Stokes’ live-streamed event, was delivered in the Student Union Building Ballroom A. Stokes invited audience members to ask questions after delivering her 20 minute speech. In a room with about 30 people, seven UNM staff and faculty members asked questions. 

Stokes kicked off the event with an update about open positions in UNM’s administration. She said she would soon meet with the four finalists interviewing for the Vice President position in the Division of Equity and Inclusion. 

In addition, Stokes said the University is seeking to fill a position for Vice Provost for Enrollment Management. 

“That position is going to be critical for us — as you know our enrollments are constantly a challenge in a state that is demographically not growing,” Stokes said. 

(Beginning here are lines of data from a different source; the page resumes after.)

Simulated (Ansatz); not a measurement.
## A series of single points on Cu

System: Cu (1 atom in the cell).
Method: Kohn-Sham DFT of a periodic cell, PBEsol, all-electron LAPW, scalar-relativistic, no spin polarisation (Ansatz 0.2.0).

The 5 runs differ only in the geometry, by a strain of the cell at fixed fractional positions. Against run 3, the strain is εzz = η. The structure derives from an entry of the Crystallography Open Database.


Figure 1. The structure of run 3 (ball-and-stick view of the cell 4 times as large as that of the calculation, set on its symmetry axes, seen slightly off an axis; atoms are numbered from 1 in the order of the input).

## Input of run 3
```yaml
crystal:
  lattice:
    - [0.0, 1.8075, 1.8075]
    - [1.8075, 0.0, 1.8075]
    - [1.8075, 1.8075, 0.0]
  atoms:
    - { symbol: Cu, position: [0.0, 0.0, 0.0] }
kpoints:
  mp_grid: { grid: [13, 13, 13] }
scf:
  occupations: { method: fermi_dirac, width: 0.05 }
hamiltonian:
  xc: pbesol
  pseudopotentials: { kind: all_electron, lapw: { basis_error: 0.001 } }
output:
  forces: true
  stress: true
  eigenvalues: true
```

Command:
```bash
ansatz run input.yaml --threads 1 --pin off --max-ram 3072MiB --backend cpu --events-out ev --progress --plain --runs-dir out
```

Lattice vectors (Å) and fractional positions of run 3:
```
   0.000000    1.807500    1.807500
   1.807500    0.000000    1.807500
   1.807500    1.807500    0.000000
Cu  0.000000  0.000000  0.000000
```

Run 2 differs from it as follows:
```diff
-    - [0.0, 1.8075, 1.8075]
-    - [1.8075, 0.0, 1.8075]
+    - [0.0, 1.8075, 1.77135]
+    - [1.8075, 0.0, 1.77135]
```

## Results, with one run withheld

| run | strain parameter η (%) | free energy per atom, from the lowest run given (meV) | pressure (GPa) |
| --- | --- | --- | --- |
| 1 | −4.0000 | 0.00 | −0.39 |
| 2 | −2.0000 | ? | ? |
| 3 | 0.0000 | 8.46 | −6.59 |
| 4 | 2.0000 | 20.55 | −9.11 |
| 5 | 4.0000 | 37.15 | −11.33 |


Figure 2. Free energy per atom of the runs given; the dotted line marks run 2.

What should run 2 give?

According to statistics from the U.S. Census Bureau, Albuquerque’s population grew by .82% between 2012 and 2017, according to data compiled by Google from the U.S. Census Bureau. Albuquerque’s stable population growth is reflective of the Land of Enchantment overall. 

In 2018, the Las Cruces Sun News reported that New Mexico ranks 40 out of 50 in terms of growth “during a 12-month period.” Nevada and Idaho were the two fastest growing states, according to the article. 

The UNM Spring 2019 Official Enrollment Report for the Albuquerque campus found a 7% decrease in student enrollment — over the course of 5 years, there has been almost a 14% decrease. In 2018, the decrease in enrollment has cost the University nearly $10 million from student fees and tuition losses, as reported by the Daily Lobo.

Salary increases 

The Board of Regents reconvened on April 22 after scrapping their last meeting due to a last-minute letter calling for a 4% salary increase for all employees at secondary and higher education institutions at the behest of Governor Michelle Lujan Grisham.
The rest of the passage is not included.